Earth observing (EO) satellite missions have typically required large spacecraft with multiple payloads, resulting in high costs. For example, the 1997 SeaStar satellite (known later as OrbView-1) with its Sea-viewing Wide Field-of-View Sensor (SeaWiFS)2, 3 cost more than $100M,4 including the sensor, spacecraft, and launch costs. A constellation of EO CubeSats could change this, providing daily or finer temporal resolution and better spatial resolution for dramatically reduced cost.

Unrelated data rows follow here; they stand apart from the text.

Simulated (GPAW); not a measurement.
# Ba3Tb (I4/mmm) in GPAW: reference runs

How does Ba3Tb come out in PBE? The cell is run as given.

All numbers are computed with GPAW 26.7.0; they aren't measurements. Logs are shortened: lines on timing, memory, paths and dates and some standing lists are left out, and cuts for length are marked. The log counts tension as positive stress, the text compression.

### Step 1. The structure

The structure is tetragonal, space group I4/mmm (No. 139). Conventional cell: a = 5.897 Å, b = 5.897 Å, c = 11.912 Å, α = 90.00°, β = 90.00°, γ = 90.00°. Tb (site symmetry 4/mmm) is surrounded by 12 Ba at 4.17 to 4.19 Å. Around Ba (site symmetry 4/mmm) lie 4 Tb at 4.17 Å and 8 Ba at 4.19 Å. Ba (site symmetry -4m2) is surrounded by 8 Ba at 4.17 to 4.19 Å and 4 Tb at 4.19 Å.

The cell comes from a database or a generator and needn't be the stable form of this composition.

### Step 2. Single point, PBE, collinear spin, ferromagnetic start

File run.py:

CubeSats are small, inexpensive satellites built on a concept created by Stanford University's Space Systems Development Laboratory and California Polytechnic State University intended to provide less-expensive access to space.5, 6 SeaHawk is a CubeSat fitted with a low-cost, miniature ocean color sensor known as HawkEye that will allow fine-spatial-resolution observations of the ocean. SeaHawk's low cost, mass, and volume, and short development time should enable more similar EO missions in the future. SeaHawk (see Figure 1) will be 200 times smaller (10×10×30 cm3 vs. 50×50×200 cm3) and 100 times lighter (∼3kg vs. 309kg) than OrbView-1, with eight times finer resolution (120m vs. 1km) and similar signal-to-noise ratio.

Figure 1. The HawkEye ocean color sensor interfaces to a CubeSat bus via four corner side-rails connected to the satellite bus.

Two SeaHawk CubeSats7–9 are being built over a two-year period (2015–2017) to be launched in 2018, for a cost of $1.7M. SeaHawk has completed its Critical Design Review. There is no technology development involved because commercial subsystems are used throughout. SeaHawk is a 3U CubeSat composed of a 2U standard bus produced by Clyde Space of Glasgow, Scotland, and a 1U HawkEye multispectral ocean color sensor.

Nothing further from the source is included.